Start assessing assets as well as needs

For the policy-minded folk out there, here is our response to the consultation which closes on Friday 28th about developing Joint Strategic Needs Assessments and Joint Health and Wellbeing Strategies (email JSNAandJHWS@dh.gsi.gov.uk to respond). For the non-policy interested, our key point is that, when they are planning, councils need to start looking for the hidden assets (eg community groups) within their areas, not just at what people’s needs are. They must get better at that too though, in particular they need to start trying to understand  what personal budget holders and ‘self-funders’ (people who spend their own money on social care) want, need and get. Here’s the full version:

We are responding on the extent to which the proposals support the care and support White Paper aspirations to create a social care system based upon the principles of prevention, promoting well-being and fostering new partnerships between citizens, communities, services and the state.

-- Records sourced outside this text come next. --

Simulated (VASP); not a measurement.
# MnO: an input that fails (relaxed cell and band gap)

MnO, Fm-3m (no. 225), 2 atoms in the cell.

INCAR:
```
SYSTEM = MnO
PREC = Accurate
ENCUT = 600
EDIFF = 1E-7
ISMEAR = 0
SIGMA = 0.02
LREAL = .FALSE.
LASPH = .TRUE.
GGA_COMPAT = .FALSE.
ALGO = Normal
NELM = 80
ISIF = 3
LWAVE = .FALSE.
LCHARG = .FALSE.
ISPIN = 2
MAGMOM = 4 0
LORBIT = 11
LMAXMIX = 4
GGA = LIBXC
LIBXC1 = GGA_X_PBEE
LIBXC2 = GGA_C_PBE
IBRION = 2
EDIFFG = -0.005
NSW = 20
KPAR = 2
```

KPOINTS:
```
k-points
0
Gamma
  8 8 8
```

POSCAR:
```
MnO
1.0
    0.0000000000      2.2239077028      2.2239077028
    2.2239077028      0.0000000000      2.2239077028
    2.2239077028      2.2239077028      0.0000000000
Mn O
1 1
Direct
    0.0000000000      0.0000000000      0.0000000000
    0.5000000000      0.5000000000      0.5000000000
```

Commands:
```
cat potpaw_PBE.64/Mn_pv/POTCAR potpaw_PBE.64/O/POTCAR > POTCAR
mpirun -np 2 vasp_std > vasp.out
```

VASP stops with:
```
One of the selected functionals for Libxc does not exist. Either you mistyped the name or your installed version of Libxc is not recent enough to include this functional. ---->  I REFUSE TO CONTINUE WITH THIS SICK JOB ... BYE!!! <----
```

The White Paper introduces the language of ‘assets approaches’ to social care, outlining how public services can become more productive and effective if they are co-produced with service users, families and communities. This is particularly relevant to the sphere of public health and the promotion of well-being: it is not possible to impose healthy lifestyles upon people or communities from the outside, but it is possible to provide people with the information, tools and peer support structures to make more informed and positive choices and to influence others positively.

To embed assets approaches within strategic planning for health and well-being, we strongly recommend that Joint Strategic Needs Assessments are reframed as Joint Strategic Needs and Assets Assessments, with guidance provided to authorities on involving citizens and community groups in mapping the whole range of assets available to them, as well as mapping the area’s needs. Many relevant assets are currently not known to strategic planners.

We feel that the draft guidance does not give a strong enough message on supporting citizens and community groups to be at the heart of commissioning and strategic planning. The guidance is still framed in terms of professionals consulting with citizens and then making decisions. This is out of step with the principles of localism, right to challenge and community rights enshrined in recent legislation.

For instance, when our sister organisation, Community Catalysts carries out mapping work as it has done in a range of local authority areas, it discovers in some cases dozens of micro-enterprises working in the health and care fields which have been previously unknown to councils. These include enterprises set up by people who use services, although, as set out in Shared Lives Plus/ Community Catalysts reports such as A Map for Micro-enterprise and Ten Ways to Stop Bashing and Start Boosting Micro-enterprise, we are only beginning to explore the potential for enterprises and services to be led and owned by people who use services.

The support, development and inclusion of user-led organisations needs also to be much more strongly and clearly set out as a key factor in producing a successful JSNA and HWBS. Assessments and strategies should have the goal of helping people who use services to act collectively, including through exercising their purchasing power, in order to shape the provider market. People with personal budgets and Direct Payments can exercise control over individual purchasing decisions through those means, but cannot individually shape the range of provision from which they can choose. Shaping the market requires support to act collectively. Accessible and flexible virtual marketplaces which bring together personal budget holders and existing and potential providers of all sizes will be an important part of achieving this. There is a need in most areas to gather information on the aspirations and met and unmet needs of personal budget holder and self-funders and few, if any areas have mechanisms in place with which to use such information to inform their JSNAs.

Most social care is provided by families (Carers UK estimate the current value of unpaid family care to dwarf the state’s contribution at well over £100bn pa). Family carers and their representatives are therefore one of the most important stakeholders in planning care and the state should recognise that in many cases its interventions will be effective only in as much as they support unpaid caring.

We recommend Local Area Coordination, among other Asset-Based Community Development approaches (see White Paper), as a well-developed and evidenced approach to finding and building community assets and resilience.

We also believe that Health and wellbeing boards should routinely include providers and move away from gladiatorial commissioner/ provider relationships to a more modern approach to commissioning and planning. Many authorities are overly risk-averse in their interpretation of EU procurement law in relationship to involving current and potential providers in strategic planning processes. The potential conflicts of interest in so doing are manageable.